I recently ran into an old acquaintance while shopping with my daughter. I hadn’t seen this woman in about five years and we haven’t kept in touch on social media. The conversation started off by us meeting each other’s children and talking about our oldest beginning kindergarten in the fall. We then transitioned to talk about old co-workers we had kept up with and what they were doing nowadays. The conversation was surface but polite, until it wasn’t.
This woman lowered her voice, leaned into me, and whispered, “I noticed you aren’t wearing a wedding ring. Did you get divorced?”
Sigh. The dreaded question. The anxiety slowly began to creep in and I could feel my skin turning red.
I worked hard to keep a calm, leveled voice when I replied. “Yes, I got divorced a few years ago.” I intentionally kept my answer short in hopes that doing so would be a clue to my discomfort with the current topic of conversation.

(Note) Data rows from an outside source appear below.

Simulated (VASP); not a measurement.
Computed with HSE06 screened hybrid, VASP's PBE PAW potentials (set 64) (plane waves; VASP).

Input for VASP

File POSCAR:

“Oh no, that’s terrible. Was someone unfaithful?” By this time I can guarantee my eyes were wide and the horror was beginning to display itself on my face. I wanted to find my inner child on the playground and run as fast as I could away from this public display of humility.
I answered by telling her the circumstances didn’t matter and that the result was still the same: a marriage ending.
I will never forget the words she spoke next: “It’s a shame that such a cute girl is going to waste. I’m sure it’s tough to find a man who is OK with you having baggage.”
It took every ounce of composure I could find to bite my tongue. I looked down at my daughter, who by that point was looking up at me wondering why this exchange had all of the sudden turned tense. I grabbed her hand, said goodbye to the other children, and walked straight out of the store.
I shed tears in my car. In my safe place. I cried out of embarrassment. I cried out of anger. I cried out of shame. And I cried out of sadness.
I was broken by this person’s words and that made me cry more.
This was not the only time I have felt as though I walk around wearing a red letter on my chest. Society has a way of making us feel as though every family should be traditional: one father, one mother, two or three children, and zero issues. Well, that simply isn’t the case.
Our world is made of beautiful, blended families and each one is unique in makeup. We all have troubles we go through, whether they be of financial, emotional, health, or social in nature. It is guaranteed that we can all relate to one another in some form or fashion because we are more alike than we care to admit at times.
While it may be human nature to judge quickly or jump to conclusions, I challenge us all to practice the pause and look through a lens of empathy.
Our story may not be the same but we all have a place in this world. We all belong. And we should work to make others feel as though they do, too.
I refuse to wear the scarlet letter of society and am proud of my beautiful family of two.